A few days before we left for Magdala (after the political trial), Messrs. Staiger, Brandeis, and the two hunters, foreseeing that captivity, and probably chains, would be our lot before long, availed themselves of a former permission they had obtained to remain near Mrs. Flad during her husband's absence, in order to keep clear of the coming storm. McKelvie (a former captive, and servant of Capt. Cameron,) pretended sickness, also remained behind, and shortly afterwards took service with his Majesty. Mackerer (also a former captive, and servant of Capt. Cameron,) had previously been in Theodore's service, and preferred to return to him rather than go through a second captivity at Magdala. Little were they aware at the time how much they would have to go through themselves.

Mrs. Rosenthal, on account of her health, could not accompany us then; afterwards she several times applied for leave to join her husband, but until a couple of months before our release, was always refused on some specious reason or the other. Mrs. Flad and children belonged to the same party, having been left by her husband on his departure, under the protection of the "Gaffat people."

Altogether the number of Europeans with his Majesty during the time of our captivity at Magdala, including Mr. Bardel, was fifteen, exclusive of the two ladies and several half-castes.

Theodore had no sooner returned to Debra Tabor, after sending us to Magdala, than he set to work, with the assistance of the Europeans, casting cannons of various shapes and sizes, and mortars of immense weight and calibre. Gaffat, where the foundry had been erected, was only a few miles from Debra Tabor, and every day Theodore was in the habit of riding down with a small escort and superintending the works. On these occasions, the four who had remained behind (Mr. Staiger and his party) usually came to present their respects, but did not work. Mackerer and McKelvie had been apprenticed to some of the Gaffat people, and did their utmost to please the Emperor, and he, to encourage them, presented them with a silk shirt and 100 dollars each. One morning when the four had come as usual to look on, Theodore, in an angry voice, asked them why they did not work with the others. They perceived by his tone and manner that it was imprudent to refuse; and accordingly bowed in acquiescence and set to work. Theodore, to mark his pleasure, ordered them to be invested with robes of honour, and sent them also 100 dollars each. For some time they worked at the foundry, but were afterwards sent with Mr. Bardel to make roads for the artillery; Theodore, with his usual caution, having two constructed at the same time, one in the direction of Magdala, the other leading towards Godjam, so as to leave every one, his people and the rebels, in doubt as to his movements.

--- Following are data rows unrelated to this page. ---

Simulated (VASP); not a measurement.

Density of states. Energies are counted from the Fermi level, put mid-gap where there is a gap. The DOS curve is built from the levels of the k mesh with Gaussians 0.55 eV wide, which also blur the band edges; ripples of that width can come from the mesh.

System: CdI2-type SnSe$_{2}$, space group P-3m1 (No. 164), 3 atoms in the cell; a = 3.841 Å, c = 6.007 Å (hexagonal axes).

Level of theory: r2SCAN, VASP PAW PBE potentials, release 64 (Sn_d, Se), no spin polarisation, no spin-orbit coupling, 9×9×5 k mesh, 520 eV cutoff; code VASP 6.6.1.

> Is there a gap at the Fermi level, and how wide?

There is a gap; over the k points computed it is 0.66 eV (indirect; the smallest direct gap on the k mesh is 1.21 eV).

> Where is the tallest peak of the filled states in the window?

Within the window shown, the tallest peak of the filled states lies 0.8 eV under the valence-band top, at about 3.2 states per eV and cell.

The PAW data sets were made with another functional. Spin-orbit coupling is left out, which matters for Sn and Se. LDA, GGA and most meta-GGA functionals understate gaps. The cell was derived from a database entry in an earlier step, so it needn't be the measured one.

At this time Mr. Brandeis and Mr. Bardel happened to meet at some hot springs not far from Debra Tabor, whither they had gone with his Majesty's permission for the benefit of their health. Though Bardel was not a favourite; being justly distrusted by all, it seems that a kind of intimacy sprung up between the two, and in an hour of confidence Mr. Brandeis revealed to Bardel a plot they had made to run away, proposing to him to join their party. Bardel accepted. A short time afterwards they returned to Debra Tabor, or rather to a short distance from it, where they were making the roads. They at once set to work to complete their arrangements, and at last, everything being ready for the route, they fixed upon the night of the 25th of February for their departure. Towards ten in the evening Bardel looked into the tent where all were assembled, and seeing at a glance that everything was ready, pretended to have forgotten something in his tent, and begged them to wait a few minutes for him. They agreed, and mounting his horse, Bardel started at full gallop to fetch Theodore. That man, so unprincipled that even Abyssinians looked upon him with contempt, had basely betrayed, out of mere love of mischief, those poor men who had trusted in him. Theodore was quite taken aback when Bardel told him that the four he had taken into his service, and Mackerer, were on the point of deserting. "But were you not also one of the party?" Theodore inquired. Bardel said that it was true; but if he had entered into the plot, it was only to be able to prove his attachment to his master by revealing it to him, when he could with his own eyes assure him of the correctness of the assertion. Theodore accompanied him to the tent where the others were anxiously expecting their companion's return. Fancy their dismay and astonishment when they saw the Emperor quietly walking in followed by their betrayer!

Theodore was calm, asked them why they were so ungrateful, and why they wanted to run away? They replied that they longed to see their country. They were given in charge to the soldiers who had accompanied Theodore, chained hand and foot, each of them to one of their servants; all their followers were stripped naked, tied with ropes, and several of them killed. Their condition ever since was most dreadful: they were confined at first with hundreds of starving and naked Abyssinians, witnessed the execution of thousands, many of whom had been their bed companions, and expected at any instant to be called upon to pay with their lives the penalty of their rash attempt. However, Theodore after a while made a difference between them and his people, he set apart a small tent for them, did not deprive them of all their clothes, and allowed them some servants to prepare their food.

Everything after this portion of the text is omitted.